From: Takahiro Yasui <tyasui@redhat.com>
To: dm-devel@redhat.com
Subject: Re: [PATCH 7/7] Hold all write bios when errors are handled
Date: Wed, 25 Nov 2009 17:47:36 -0500 [thread overview]
Message-ID: <4B0DB408.6020906@redhat.com> (raw)
In-Reply-To: <20091125202346.GB1673@us.ibm.com>
On 11/25/09 15:23, malahal@us.ibm.com wrote:
> Mikulas Patocka [mpatocka@redhat.com] wrote:
>>
>>>> Imagine this scenario:
>>>> * secondary leg fails
>>>> * write fails on the secondaty leg and succeeds on the primary leg
>>>> and is successfully complete
>>>> * the computer crashes
>>>> * after a reboot, the primary leg is inaccessible and the secondary leg is
>>>> back online --- now raid1 would be returning stale data.
>>>
>>> The software can detect this case. We can fail this completely or use
>>> the data from the secondary that could be "stale" with help from admin.
>>> Let us call this method 1.
>>
>> You can't detect it because the computer crashed *before* you write the
>> information that the secondary leg failed to the metadata.
>>
>> So, after a reboot, you can't tell if any mirror leg failed some requests
>> before the crash.
>
> My definition of 'primary' is the first leg. Now on, I will use "first
> leg" to avoid confusion. On a reboot, LVM can find if its first leg is
> missing. If it is missing, it can ask the admin whether to use the
> 'second' leg or not. When I said, "software" can detect, I really meant
> that LVM can detect that the "first leg" is missing.

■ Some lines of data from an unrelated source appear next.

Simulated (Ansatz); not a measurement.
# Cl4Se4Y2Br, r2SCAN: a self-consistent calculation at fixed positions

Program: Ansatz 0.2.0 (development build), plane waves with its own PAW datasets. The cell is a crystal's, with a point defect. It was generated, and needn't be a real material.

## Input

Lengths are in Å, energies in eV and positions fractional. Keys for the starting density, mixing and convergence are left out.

I think again the scenario which Mikulas pointed. It looks double failures
(fails happened on two legs), and human intervention would be acceptable.
However, how do we know if the second leg contains valid data?
There might be two cases.
1) System crashed during write operations without any disk failures, and
the first leg fails at the next boot.
We can use the secondary leg because data in the secondary leg is valid.
2) System crashed after the secondary leg failed, and the first leg fails
and the secondary leg gets back online at the next boot.
We can't use the secondary leg because data might be stale.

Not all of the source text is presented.